The new leader was very ambitious and even if he had now all the Kai under his control he immediately attacked other daimyos from the neighboring province of Shinano, destroying first the Murakami clan. His next target was the Suwa clan, comprehensively defeated in 1542 - their leader, Suwa Yorishige, was taken prisoner and later murdered. Of all the Suwa clan only the daughter of Suwa Yorishige survived (we don't know her name - she is known only as Lady Suwa). Impressed by her beauty Takeda Harunobu took her as a concubine and she gave him his favorite son, Takeda Katsuyori, who is another important character in the film.
Having completed the conquest of Shinano province and having signed the alliance with the powerful daimyo Imagawa of Suruga, young Harunobu beacame a very famous and powerful warlord - from that moment he was called "The Tiger of Kai". It was at that time that encouraged by his main strategist, Yamamoto Kansuke, he had made a new war banner, under which the Takeda clan would fight from now on - and which would become a legend in its own. This banner was called "Furin Kazan", from characters signifying "Wind, Forest, Fire, Mountain" and the flag itself carried the inscription taken from Sun Tzu's writings, precising the characteristics necessary for a great general: "Fast as the wind, silent as the forest, ardent as the fire, calm as the mountain".
His next target was the province of Echigo and its young lord Nagao Kagetora, who had the particularity of being not only an exceptionnal warrior but also a buddhist monk, better known under his religious name Uesugi Kenshin and also called "The Dragon of Echigo". The long confrontation between the "Tiger of Kai" and "Dragon of Echigo" lasted 14 years, roughly from 1550 to 1564. During this time they fought no less than five battles at the Kawanakajima plain!
In 1559 Takeda Harunobu decided to become himself a novice Buddhist monk and took a new name - from that moment on he was known as Takeda Shingen.
The culmination of the confrontation between the Takeda and Uesugi armies was the fourth battle of Kawanakajima, in 1561, in which at one moment Takeda Shingen and Uesugi Kenshin fought one against other, swords in hand! Takeda Shingen was wounded during this fight - and as you will see, the scar from this wound plays an important role in "Kagemusha" plot. The battle itself however was a draw - Uesugi Kenshin lost more soldiers (4000 against 3000 for the Takeda clan) but he could withdraw without being bothered by exhausted enemies. The Takeda clan lost also two precious generals - the famous strategist Yamamoto Kansuke and Shingen's loyal younger brother, Takeda Nobushige.

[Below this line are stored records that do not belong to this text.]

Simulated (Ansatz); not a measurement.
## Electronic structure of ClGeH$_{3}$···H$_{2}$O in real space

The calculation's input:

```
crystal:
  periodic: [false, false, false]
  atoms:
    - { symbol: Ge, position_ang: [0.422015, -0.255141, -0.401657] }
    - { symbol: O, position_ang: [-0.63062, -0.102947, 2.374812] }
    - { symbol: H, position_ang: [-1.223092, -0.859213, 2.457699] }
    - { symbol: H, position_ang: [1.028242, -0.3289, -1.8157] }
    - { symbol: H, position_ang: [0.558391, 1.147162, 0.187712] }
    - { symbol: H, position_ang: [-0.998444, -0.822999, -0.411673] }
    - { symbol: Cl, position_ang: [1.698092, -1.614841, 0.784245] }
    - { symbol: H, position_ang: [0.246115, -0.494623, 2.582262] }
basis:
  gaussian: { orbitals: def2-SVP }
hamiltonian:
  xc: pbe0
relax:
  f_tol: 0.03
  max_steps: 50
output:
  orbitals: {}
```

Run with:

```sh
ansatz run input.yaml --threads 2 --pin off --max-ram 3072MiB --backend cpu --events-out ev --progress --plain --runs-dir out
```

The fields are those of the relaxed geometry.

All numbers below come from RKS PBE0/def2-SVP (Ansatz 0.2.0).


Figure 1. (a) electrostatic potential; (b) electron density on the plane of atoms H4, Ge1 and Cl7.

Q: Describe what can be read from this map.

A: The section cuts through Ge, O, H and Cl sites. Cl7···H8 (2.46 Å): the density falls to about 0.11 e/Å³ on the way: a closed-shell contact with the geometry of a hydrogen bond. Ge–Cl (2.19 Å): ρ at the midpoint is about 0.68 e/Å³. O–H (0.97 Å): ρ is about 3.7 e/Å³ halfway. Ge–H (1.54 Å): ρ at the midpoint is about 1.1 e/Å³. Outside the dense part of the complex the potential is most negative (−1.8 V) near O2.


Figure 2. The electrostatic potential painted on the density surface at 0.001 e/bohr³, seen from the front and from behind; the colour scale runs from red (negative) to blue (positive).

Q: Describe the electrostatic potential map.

Realizing that his fight against Uesugi Kenshin is a dead end, Takeda Shingen made peace with his old nemesis in 1564. Uesugi Kenshin appears briefly in "Kagemusha" without being openly named - you will recognize him by his impressive monastic clothes and the buddhist rosary he always held in hands. Both warlords needed peace because a new power was rising in Japan: Oda Nobunaga, the terrifying and somehow extravagant daimyo of Owari, who apears a lot in "Kagemusha" (including a greatly hilarious scene in which he and his guest taste some Portuguese wine or like they call it "barbarian sake"...).
In 1560 Oda Nobunaga greatly weakened the powerful Imagawa clan from Suruga by winning the battle of Okehazama. Seeing that Suruga province was now ripe for picking, Takeda Shingen betrayed his Imagawa allies and finally seized this precious land in 1569. The Takeda clan was now a major power and one of two top pretenders to the control over all Japan. The only rival of the Takeda was the alliance between Oda Nobunaga and a young daimyo from Mikawa, a certain Matsudaira Takechiyo, who in 1567 changed his name and became Tokugawa Ieyasu - this latter famous character also appears in "Kagemusha"...
In 1567 Takeda Yoshinobu, Shingen's oldest son by his wife, Lady Sanjo, rebelled against his father resenting his favouritism towards Katsuyori. Easily defeated, Yoshinobu was forced by his father to commit seppuku.
After defeating Oda Nobunaga and Tokugawa Ieyasu in some minor engagements and in the major battle at Mikatagahara on 25 January 1573, Takeda Shingen besieged, at the end of January 1573, the castle of Noda defended by 500 men loyal to Tokugawa Ieyasu. This is AT THAT MOMENT THAT "Kagemusha" BEGINS - and I will not say much more about the action of the film.
"Kagemusha" means "the shadow warrior" and in feudal Japan was the word designing the decoys used by some warlords to impersonate them in various occasions, to avoid risks of assasination or to let them recover in peace from sickness or simply to allow them to catch a moment of rest during the campaign... The use of "kagemushas" was a common practice and it gave of course occasion to some wild rumors - according to some of them, Tokugawa Ieyasu himself was supposedly killed at the second siege of Osaka in 1615 and during the following 12 months was replaced by a decoy, the time that his power is safely transmitted to his son (that story is almost certainly NOT true). In our times the decoys are also used - the most famous was certainly Clifton James, a simple soldier who for a time impersonated Montgomery, in order to deceive Axis intelligence services...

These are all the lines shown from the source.